Classified documents found at Penn Biden Center for Diplomacy and Global Engagement


Classified documents have been found at the Penn Biden Center for Diplomacy and Global Engagement in Washington, prompting a Justice Department probe, CBS News reported Monday afternoon.

Citing “two sources with knowledge of the inquiry,” CBS reported that the probe involves “roughly 10 documents” found at “President Biden’s vice-presidential office at the center.”

Attorney General Merrick Garland has assigned John Lausch, the U.S. attorney in Chicago, to review the classified papers and determine how they ended up at the Penn Biden Center.

Richard Sauber, special counsel to the president, confirmed to CBS News that the materials were identified by the president’s lawyers on Nov. 2.

They were found when the lawyers “were packing files housed in a locked closet to prepare to vacate office space at the Penn Biden Center in Washington, D.C.,” he said.

“The discovery of these documents was made by the President’s attorneys,” Mr. Sauber’s statement said. “The documents were not the subject of any previous request or inquiry by the Archives. Since that discovery, the President’s personal attorneys have cooperated with the Archives and the Department of Justice in a process to ensure that any Obama-Biden Administration records are appropriately in the possession of the Archives.”

CBS News, citing its unnamed sources, reported that “the documents were contained in a folder that was in a box with other unclassified papers.”

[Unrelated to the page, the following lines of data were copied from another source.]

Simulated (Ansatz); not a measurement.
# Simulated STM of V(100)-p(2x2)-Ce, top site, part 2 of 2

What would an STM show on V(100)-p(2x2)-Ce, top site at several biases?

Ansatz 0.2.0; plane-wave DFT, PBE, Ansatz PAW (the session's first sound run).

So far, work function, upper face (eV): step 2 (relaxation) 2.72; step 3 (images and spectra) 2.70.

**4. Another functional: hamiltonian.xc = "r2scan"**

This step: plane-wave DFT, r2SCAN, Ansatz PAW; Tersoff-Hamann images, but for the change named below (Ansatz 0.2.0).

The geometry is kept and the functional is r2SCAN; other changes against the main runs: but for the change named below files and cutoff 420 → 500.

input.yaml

Neither the level of the classification nor the documents’ general content were reported.

“The review is considered a preliminary step, and the attorney general will determine whether further investigation is necessary, including potentially appointing a special counsel,” CBS wrote.

The Penn Biden Center is a University of Pennsylvania-affiliated think tank several blocks from the White House and named for Mr. Biden before he became president.